G20 to Mention Regional ‘Conflicts’ in Tight Draft Statement

REUTERS/Carla Carniel
Brazil’s Minister of the Environment Marina Silva, U.S. Treasury Secretary Janet Yellen and Abrao Neto, CEO of American Chamber of Commerce for Brazil, take part in a meeting on the U.S.-Brazil economic relationship, in Sao Paulo, Brazil, February 27, 2024.

SAO PAULO (Reuters) – Group of 20 finance leaders meeting in Brazil this week are expected to make only a passing reference in their closing statement to regional conflicts, according to a draft version seen by Reuters, due to deep divisions over wars in Gaza and Ukraine.

The draft communique, far shorter than previous years as host nation Brazil works to sidestep geopolitical controversies, also said the likelihood of a soft landing in the global economy has increased, but uncertainty remains high.

“Risks to the global economic outlook are more balanced,” with faster-than-expected disinflation and more growth-friendly fiscal consolidation underpinning growth, the draft said.

Kristalina Georgieva, head of the International Monetary Fund said the overall impact of wars was always negative, and the Israel-Gaza war was clearly adding to uncertainty for the global economy at a time of sluggish growth.

But she said it was still crucial for G20 finance officials to gather, noting that the recent agreement on digital services at the World Trade Organization showed cooperation still worked.

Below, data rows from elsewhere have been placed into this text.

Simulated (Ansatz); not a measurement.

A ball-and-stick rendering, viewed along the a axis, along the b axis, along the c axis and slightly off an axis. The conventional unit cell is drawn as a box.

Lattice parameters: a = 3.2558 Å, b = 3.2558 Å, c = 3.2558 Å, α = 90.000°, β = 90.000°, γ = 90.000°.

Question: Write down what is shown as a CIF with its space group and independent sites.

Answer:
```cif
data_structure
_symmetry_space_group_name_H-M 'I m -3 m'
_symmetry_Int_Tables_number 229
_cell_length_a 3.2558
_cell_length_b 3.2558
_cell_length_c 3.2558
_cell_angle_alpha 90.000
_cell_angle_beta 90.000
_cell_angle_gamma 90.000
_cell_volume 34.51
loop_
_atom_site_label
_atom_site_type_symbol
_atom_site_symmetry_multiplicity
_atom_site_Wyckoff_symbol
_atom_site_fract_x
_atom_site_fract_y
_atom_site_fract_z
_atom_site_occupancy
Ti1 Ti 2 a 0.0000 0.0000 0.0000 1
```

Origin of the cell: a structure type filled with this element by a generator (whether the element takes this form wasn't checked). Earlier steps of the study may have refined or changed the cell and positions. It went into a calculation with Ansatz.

“Nobody wants any further deterioration in economic relations,” she told Reuters in an interview. “Talking with each other is the only way we can steer the world to a better performance.”

Last week’s gathering of foreign ministers in Rio de Janeiro exposed deep divisions over Russia’s invasion of Ukraine and Israel’s bombardment of Gaza. After that meeting, G20 finance officials are expected to set aside geopolitics and focus on global economic issues as they gather in Sao Paulo this week.

The draft communique being fine-tuned by deputy finance ministers reflects a delicate effort to acknowledge regional conflicts while maintaining consensus, which Brazil has emphasized during its presidency of the G20 major economies.

“Among the downside risks to the global economy are [wars and] escalating conflicts, geoeconomic fragmentation, rising protectionism and trade routes disruptions,” the draft communique said.

The reference to “wars” in brackets reflects efforts to reach a consensus on the final language, said a person familiar with the matter.

Brazil’s coordinator of the finance track at G20, Tatiana Rosito, said on Tuesday that the group is moving towards a short communique that reflects Brazilian priorities.

While wars in Ukraine and Gaza may get no direct mention in the joint communique and less emphasis in plenary sessions, they were boiling over on the sidelines.

U.S. Treasury Secretary Janet Yellen on Tuesday called on allies to move forward urgently to unlock the value of frozen Russian sovereign assets to help Ukraine, prompting an angry response from Russian officials.

Canada threw its support behind the U.S. idea with Finance Minister Chrystia Freeland saying on Tuesdaythe two countries agreed on the urgent need to move forward with confiscating frozen Russian sovereign assets to help Ukraine.

She and G7 peers are expected to discuss the matter during a separate meeting on Wednesday morning.

But Russian Finance Minister Anton Siluanov warned that Yellen’s proposal, if realized, would lead to a response that could escalate tensions.

“We believe this proposal to be deeply fallacious and also destructive because it undermines the very foundation and pillars of the world financial system,” he told reporters.

On the conflict in Gaza, Yellen said Israel has agreed to resume tax revenue transfers to the Palestinian Authority to fund basic services and bolster the West Bank economy. She called on Israel to allow commerce to resume there for the sake of its own economy and that of the Palestinians.


Progress on Brazil’s proposed communique is advancing smoothly into the home stretch, a German government representative said on Tuesday.

“The whole thing is progressing very well,” the official told a press briefing in Germany, adding that the final document would highlight global economic resilience, while noting issues such as inequality between countries and excessive debt.

Brazil’s President Luiz Inacio Lula da Silva is pushing to give developing nations of the Global South more voice in G20 meetings during Brazil’s presidency, reflected in the draft communique’s focus on addressing hunger, poverty and inequality.

Finance officials and central bankers from the G20 are meeting at a time of lingering global economic uncertainties, increasing strains of record debt burdens, and worries that inflation may not yet be tamed.

In the draft communique, the G20 finance leaders gave an optimistic view on the outlook for price pressures. Inflation has receded in most economies, they said, thanks in part to “appropriate” monetary policies, easing supply chain bottlenecks and moderating commodity prices.

The draft also said the G20 group reaffirms their existing exchange-rate commitment, which warns against excess volatility and volatile currency moves as undesirable for economic growth.